Forecasting Snow

A selected chronology

·  George (1960)

·  Goree and Younkin (1966)

·  Younkin and Browne (1970)

·  Cook (1980)

·  Beckman (1987)

·  Auer (1987)

·  Morrison (1989)

·  Chaston (1989)

o  Chaston, P. R., 1989: The Magic Chart for forecasting snow amounts. Nat. Wea. Dig., 14, 20-22.

·  Garcia (1994)

·  Johnston (1995)

·  Wetzle and Martin (2001)

Locating the Area of Maximum Snowfall

taken largely from George (1960)

The 0ºC isotherm at 850 mb is used as the basic defining line for the snow area. This isotherm should be carefully checked, using all data at 850 mb (either in real-time or as a check on model performance). It should then be checked against the surface map, keeping in mind the following points:

1. In areas of precipitation, stations reporting snow should be on the cold side of the 0ºC isotherm at 850 mb; stations reporting mixed types will be very close to this isotherm.

2. In areas of no precipitation, the 0ºC isotherm at 850 mb will roughly parallel the 32ºF isotherm at the surface. In cloudy areas, the separation will be small, and in clear areas larger.

At the 850 mb level the 0ºC wet bulb temperature should be sketched in, particularly in the area where precipitation may be anticipated in the next 12 to 24 hours. This line will also serve as the first approximation of the future position of the 0ºC isotherm at 850 mb. Here, the reasoning holds that, if the atmosphere is not saturated, snow falling into it from above will be subject to evaporation and lower the wet bulb temperature to 0ºC.

At the 850 mb level the 5ºC dewpoint line, and at 700 mb level the 10ºC dewpoint line are used as the basic defining lines for the area of maximum snowfall. The area at 850 mb that lies within the overlap of the 0ºC isotherm and the -5ºC dewpoint line is the first approximation of the maximum snowfall area. All stations within this area have temperatures less than 0ºC and temperature dewpoint spreads of 5ºC or less. This area is then further refined by superimposing the sketched 10ºC dewpoint line at 700 mb upon the area. Now the final area is defined by the 0ºC isotherm and the overlapping minimum dewpoint lines from both levels. This final area becomes the one where moderate or heavy snow will be reported.

The area of maximum snowfall is in motion and must be forecast. The first basic rule for moving the area is that it maintains the same relative position to the other synoptic features of the 850 mb level and surface chart. While numerical weather prediction models may not do such a good job with forecasting the location, extent, or amount of snow, they are comparatively quite good at predicting thermodynamic values such as geopotential height and temperatures. Although there are many older methods for forecasting the motion and future location of the 850 mb isotherm, model output is generally quite reliable for this task.

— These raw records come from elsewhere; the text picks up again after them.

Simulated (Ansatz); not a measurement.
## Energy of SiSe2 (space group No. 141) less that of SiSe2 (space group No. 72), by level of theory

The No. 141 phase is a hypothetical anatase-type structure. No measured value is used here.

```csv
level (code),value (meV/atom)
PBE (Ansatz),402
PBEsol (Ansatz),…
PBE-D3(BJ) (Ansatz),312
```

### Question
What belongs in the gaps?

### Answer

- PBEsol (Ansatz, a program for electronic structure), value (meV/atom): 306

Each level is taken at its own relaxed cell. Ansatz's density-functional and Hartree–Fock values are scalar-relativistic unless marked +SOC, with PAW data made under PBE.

Using the above information, you may draw a map using the listed criteria to show where the area of maximum snowfall will occur. Make your maps neat and concise when drawing in surface pressure systems, dewpoint lines, wet bulb isotherms. Cross hatch the area where you think the area of maximum snowfall will occur.

Reference

George, J.J., 1960: Weather Forecasting for Aeronautics, Academic Press, New York, pp. 405-406.

The Cook Method

modified from Wetzle web page

The Cook Method for forecasting snowfall amounts relates the strength of the warm air advection at 200mb to the amount of snowfall in a region. Although there is a relationship between the two under the right circumstances, warm advection so far aloft does NOT cause the snowfall.

The Cook Method can be used to forecast:

1.  Location of snow

·  Where lower-troposphere temperatures support snowfall, the maximum snowfall between t=0 and t=24 occurs near the coldest 200mb temperature downstream of the warmest temperature at t=0.

·  Snow bands are almost always parallel to the 200mb geopotential height contours at t=0 or cross at a small angle from higher to lower values. The width of the snow band is frequently about the same as the distance between adjacent height contours (120gpm) on the 200mb chart.

·  The southwest end of the heavy snowband is just downstream from “maximum warm advection” (warmest 200mb air) and the northeast end should be near the eastern side of the area of coldest 200mb temperature, or limited to 14 degrees latitude downstream from warmest 200mb air.

2. Amount of snow

·  Average snow in inches from t=0 (present) to t=24 is 1/2 of the maximum “indicated warm advection” (in degrees C) at 200mb. Warm advection is defined as the difference between the warmest temperature at 200mb and the coldest temperature along the height contours within a distance of 15 degrees latitude (840nm) upstream of the forecast area.

o  If warm advection extends less than 6 degrees latitude (360nm) upstream from the forecast area, the precipitation is of short duration.

o  If cold advection is observed within 8 degrees latitude upstream of the forecast area at 700mb, divide the temperature difference by 4 instead of 2 to get the snowfall.

Reference

Cook, B.J.,1980: A snow index using 200 mb warm advection. Nat. Wea. Dig., 5, 29-40.